If the underlying rules have changed, can we even consider it the same election as pre-2009? We can't expect precedent to hold up if the Academy doesn't even count votes the same way it has in the past. It explains why, so quickly, the old rules of Oscarology have broken down—Argo winning Best Picture of 2012 without a Best Director nomination, for instance. And when you introduce precursor awards into the equation, the opportunity for error doubles: the Oscars have changed their rules, and the precursors have too. Before 2012, the British Academy of Film and Television Arts (BAFTA) only allowed practitioners of a specific craft to vote on that craft's award. The PGA switched to a preferential ballot for its version of Best Picture when the Oscars did, but they have stuck with 10 nominees rather than the Academy's flexible total. The SAG merged with another union, the American Federation of Television and Radio Artists, in 2012, adding thousands of non-film voters to its electorate. The DGA's five nominees and standard vote-counting procedure once matched the Oscars exactly but now feel obsolete. Clearly, a guild or other group that may once have been a great barometer for the Academy may now reflect totally different realities, and it's all because of the rules of the election.

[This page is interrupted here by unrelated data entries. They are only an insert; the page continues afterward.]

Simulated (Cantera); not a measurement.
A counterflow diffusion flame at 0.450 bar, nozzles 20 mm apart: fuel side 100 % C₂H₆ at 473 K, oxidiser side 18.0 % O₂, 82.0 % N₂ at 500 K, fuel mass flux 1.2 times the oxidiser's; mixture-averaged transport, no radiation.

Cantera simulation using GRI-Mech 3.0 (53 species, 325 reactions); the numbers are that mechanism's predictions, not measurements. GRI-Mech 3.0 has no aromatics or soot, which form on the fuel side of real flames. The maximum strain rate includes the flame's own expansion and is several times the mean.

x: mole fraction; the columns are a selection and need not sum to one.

Rather than relying on historical accuracy, then, it may be most helpful to simply look at each precursor award side by side with the Oscars and see how much they have in common, here and now in 2015. The two main questions to ask are (1) how similar are the voting processes and (2) how much do the electorates overlap? In theory, if two elections poll the same electorates in the same way, the results will line up exactly. Our luck will never be anywhere near that good, but here's how the major precursors stack up:

SAG

% of Academy in the SAG: 20.0% (~1,200 out of ~6,000)
% of SAG in the Academy: 1.1% (~1,200 out of ~110,000)
Voting Process: Traditional, first-past-the-post winner chosen from five nominees. The award is not for best film, but rather Outstanding Performance by a Cast in a Motion Picture—often referred to as "best ensemble."
Commentary: The SAG's top award has historically disagreed with Best Picture more often than they've agreed, and that's not surprising looking at the election specs. Although a lot of Academy members are actors, Oscar voters make up only a tiny share of the SAG, limiting the body's predictive power. The non-preferential ballot and, especially, non–Best Picture nature of the award make the election a totally different animal anyway. I wouldn't recommend even considering the SAG Award when trying to read the Oscar tea leaves; even a broken clock is right twice a day.

DGA

% of Academy in the DGA: 6.7% (~400 out of ~6,000)
% of DGA in the Academy: 2.7% (~400 out of ~15,000)
Voting Process: The DGA uses traditional, first-past-the-post vote-counting to choose among five nominees. The DGA's top award is technically for Outstanding Directorial Achievement in Feature Film, not best film overall.
Commentary: The DGA's election laws used to fit the Academy's exactly, before the last decade's reforms, but now they're pretty well out of sync. So even though the DGAs have the best 25-year predict rate of Best Picture (76%), its modern relevance may be limited. What it does have going for it is that the Oscar for Best Director still plays by the DGA rules, and a healthy 6.7% of the Academy are directors.

PGA

% of Academy in the PGA: 8.3% (~500 out of ~6,000)
% of PGA in the Academy: 7.7% (~500 out of ~6,500)
Voting Process: Instant-runoff voting determines the winner from 10 nominees. The award is technically the Darryl F. Zanuck Award for Outstanding Producer of Theatrical Motion Pictures but is understood to be the equivalent of best film.
Commentary: The PGA is best aligned with the Academy Awards; it's the only guild to use the preferential ballot, and each electorate constitutes a healthy sample size of the other. The PGA hasn't missed a Best Picture winner since the 2009 switch in both elections to instant-runoff voting.

BAFTA

% of Academy in the BAFTA: 8.3% (~500 out of ~6,000)
% of BAFTA in the Academy: 7.7% (~500 out of ~6,500)
Voting Process: The BAFTAs use traditional, first-past-the-post vote-counting to choose among five nominees for Best Film.
Commentary: The BAFTAs have the same solid overlap with the Academy as the PGA, and it's the only industry precursor to be explicitly for the best movie of the year, so it's automatically a better bet than some of the other award shows listed here. But those election rules (so 1990s!) make them a worse precursor overall than the PGA.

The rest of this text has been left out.